The Beer Dump - Talk about nasty dumps. Depending on the dumper's tolerance, the beer dump is the end result of too many beers. it could have been 2 or 22, it doesn't matter. What you get is a sinister, lengthy, noisy dump accompanied by a malevolent fog that could close a bathroom for days.
The Chili Dump - Hot when it goes in, and rocket fuel when it leaves. The chili dump stays with you all day, making your tush feel like a heat shield.
The Cable Dump - Long, curly and perfectly formed like 2 feet of E13 telephone CO-axial cable. It loops lazily around the bowl, like a friendly serpent. You wonder admiringly, "DID I DO THAT? Where did it come from?" you leave the bathroom pleased with yourself.

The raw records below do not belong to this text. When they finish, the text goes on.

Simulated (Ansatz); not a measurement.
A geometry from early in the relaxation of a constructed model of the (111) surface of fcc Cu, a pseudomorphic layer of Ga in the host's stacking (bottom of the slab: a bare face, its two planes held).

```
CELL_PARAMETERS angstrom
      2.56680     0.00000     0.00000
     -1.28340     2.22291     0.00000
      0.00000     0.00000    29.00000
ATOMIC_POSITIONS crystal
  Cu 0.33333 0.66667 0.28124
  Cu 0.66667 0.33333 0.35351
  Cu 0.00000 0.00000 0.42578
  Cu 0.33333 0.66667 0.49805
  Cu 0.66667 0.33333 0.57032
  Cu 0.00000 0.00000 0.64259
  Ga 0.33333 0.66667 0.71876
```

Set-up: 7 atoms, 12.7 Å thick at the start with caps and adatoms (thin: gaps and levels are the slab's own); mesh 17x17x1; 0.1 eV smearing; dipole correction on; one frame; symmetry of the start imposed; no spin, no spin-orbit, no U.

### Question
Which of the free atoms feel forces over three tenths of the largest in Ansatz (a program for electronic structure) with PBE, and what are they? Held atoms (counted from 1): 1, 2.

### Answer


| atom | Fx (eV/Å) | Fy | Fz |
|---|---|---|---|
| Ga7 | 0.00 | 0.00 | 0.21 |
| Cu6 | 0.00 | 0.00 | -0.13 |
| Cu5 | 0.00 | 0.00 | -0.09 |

The Latrine Dump - In case you didn't know, a latrine is a hole in the ground with a tent around it where soldiers, boy scouts and flies go to dump. Tip: Don't ever, ever look in the hole.
The Mona Lisa Dump - This is the masterpiece of dumps. It's as perfectly formed as it can be. Delicate and slender with intricacies that would make da Vinci weep. And just think, you made it yourself. You may even want to break out the Polaroid, but maybe that's going a bit too far.
The Empty Roll Dump - You're done...you reach for the toilet paper only to discover that empty cardboard cylinder. A mild panic begins coldly in your throat. You could use the curtains...no, someone would say "Where are the curtains?" Then what would you say? The rug?...too cumbersome. Then you must come to the same conclusion that every "empty roll dumper" must face...Pull up your slacks, tighten your tush and wriggle yourself to the nearest full roll.
The Splash Back Dump - You send the dump on its way, it drops like a depth charge into the bowl creating a column of cold bowl water that washes your bottom with a startlingly unpleasant shock. Now you're wet and embarrassed.
Tip: Blot instead of wiping.
The Aborted Dump - You are in mid-dump when the phone rings. What do you do? ABORT! Pinch it off, go for the phone, and save the rest for later. It isn't pretty, but you've gotta do what you gotta do
The Caesarian Dump - Pain, that's what this dump and childbirth have in common. Its simply a case of too much dump trying to go through too small a hole, and there's no obstetrician to help.
The Alfresco Dump - Everyone has had to go outdoors from time to time. This can be a rather pleasant experience really. The open air, the nature, and a good bush all contribute to the peaceful ambiance that our primitive forefathers must have enjoyed. What can screw up this harmonious interlude is a troop of brownies or a patch of poison ivy.
The Childbirth Dump - This is a dump that is simply too big to go through the aperture provided by nature for the purpose. You sit there, thinking over your dilemma. First it hurts, and it isn't going to get any better. You wonder if you'll ever see your loved ones again. You imagine the newspaper headlines screaming "Man dies trying to hatch monster loaf". You realize you'll have to resolve the crisis before you can leave the bathroom. Basically there are only three things you can do:
1. Scream
2. Call an Obstetrician
3. Hope like hell have enough Vaseline to get you through it.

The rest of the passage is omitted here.